Dislocation and rootlessness are modern phenomena which stem from the emergence of the nation state and has opened up an entire arm in academics that focuses ‘on those moments or processes that are produced in the articulation of cultural differences.’ As Homi Bhabha puts it, ‘The move away from the singularities of “class” or “gender” as primary conceptual and organizational categories, has resulted in an awareness of the subject positions—of race, gender, generation, institutional location, geopolitical locale, sexual orientation—that inhabit any claim to identity in the modern world.’ It is in this context that one could read The Inordinately Strange life of Dyce Sombre: Victorian Anglo-Indian MP and Chancery ‘Lunatic’, as many of these categories like class, gender, race, geopolitical locale, the location of culture in itself are interrogated through Dyce Sombre’s life.

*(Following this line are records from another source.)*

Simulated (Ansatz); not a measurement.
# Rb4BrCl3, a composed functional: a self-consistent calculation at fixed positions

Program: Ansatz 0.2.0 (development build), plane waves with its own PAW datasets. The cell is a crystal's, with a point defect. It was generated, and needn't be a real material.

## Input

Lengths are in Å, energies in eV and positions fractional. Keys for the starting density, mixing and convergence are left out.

Michael H. Fisher‘s nonpartisan biography of Dyce Sombre throws open naturalized certitudes in the nation state model for interrogation. By astutely capturing the inordinately strange life of Dyce Sombre, he opens the tools of the nation-state for questioning that build, sustain and challenge the normalization of culture and social norms, which suppress rather than express individuality. Dyce Sombre’s life, amidst various things is a site on which cultural and historical forces play out.
The very thought that Dyce lived and died as a man without citizenship, shows how questionable the notions of citizenship were and continue to be so in our lives. Dyce Sombre’s case exposes law as being a purveyor of culture rather than being perceived as an agent for establishing and ensuring principles of equity. Thereby the biography questions the ability of law to arrive at ‘truth’.